Ironically, accepting the CFT standards is unlikely to prevent Iran from continuing to support such groups.
By joining CFT-compliant nations, Iran would be required to adhere to standards of the FATF, an intergovernmental organization that targets money laundering around the world. After the Sept. 11, 2001 attacks, the body increasingly offered ideas on how to combat terror funding.
Foreign Minister Mohammad Javad Zarif called Sunday’s vote a “historic decision” that would make it easier for Russia and China — which also signed the nuclear accord — to continue doing business with Iran as the US restores economic sanctions on the Islamic Republic.
‘A Near-Global Terrorist Reach’
Iran remains the world’s leading state sponsor of terrorism, the Trump administration said in an annual report in September.
The State Department’s annual survey of global terrorism accused Iran of intensifying numerous conflicts and trying to undermine governments throughout the Middle East and beyond. Iran’s “terrorist affiliates and proxies,” the report said, “demonstrated a near-global terrorist reach.”
The report comes as the Trump administration is toughening its stance against Iran. President Donald Trump withdrew from the nuclear accord with Iran earlier this year and has begun to dismantle sanctions relief granted under the 2015 deal.
Re-imposing sanctions is one part of a larger effort by the US to cut Iran off from funds used to support proxy forces and support other “malign activity” in the region, including terrorism, according to Trump administration officials.
The financial crisis in the Islamic Republic has significantly affected its terror proxy Hezbollah.
“Iran uses terrorism as a tool of its statecraft, it has no reservations about using that tool on any continent,” Ambassador Nathan Sales, the State Department’s coordinator for counterterrorism, told journalists recently.
He cited Iran-linked fundraising networks in West Africa, weapons caches in South America and operational activity in Europe.
The report specifically cited the activities of Iranian Gen. Qassem Suleimani, the powerful Revolutionary Guards commander.

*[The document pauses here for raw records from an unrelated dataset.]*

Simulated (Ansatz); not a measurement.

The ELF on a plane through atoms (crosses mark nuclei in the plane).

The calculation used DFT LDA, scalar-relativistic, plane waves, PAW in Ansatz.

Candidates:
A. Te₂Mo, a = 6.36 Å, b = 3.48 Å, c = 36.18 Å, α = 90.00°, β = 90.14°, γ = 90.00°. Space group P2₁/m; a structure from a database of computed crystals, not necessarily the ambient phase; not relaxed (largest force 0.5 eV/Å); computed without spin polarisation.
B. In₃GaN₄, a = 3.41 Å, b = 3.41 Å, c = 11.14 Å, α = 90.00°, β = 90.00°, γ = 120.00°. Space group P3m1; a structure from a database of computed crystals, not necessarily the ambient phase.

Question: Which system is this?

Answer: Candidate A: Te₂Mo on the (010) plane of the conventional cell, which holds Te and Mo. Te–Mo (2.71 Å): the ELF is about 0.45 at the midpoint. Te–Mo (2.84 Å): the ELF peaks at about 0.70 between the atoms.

Iran uses the Revolutionary Guards “to provide support to terrorist organizations, provide cover for associated covert operations, and create instability in the Middle East,” the report stated.
Secretary of State Mike Pompeo said sanctions are an important pillar in US policy toward Iran and will remain in place until the Iranian government radically changes course.
“They’ve got to behave like a normal country. That’s the ask. It’s pretty simple,” said Pompeo.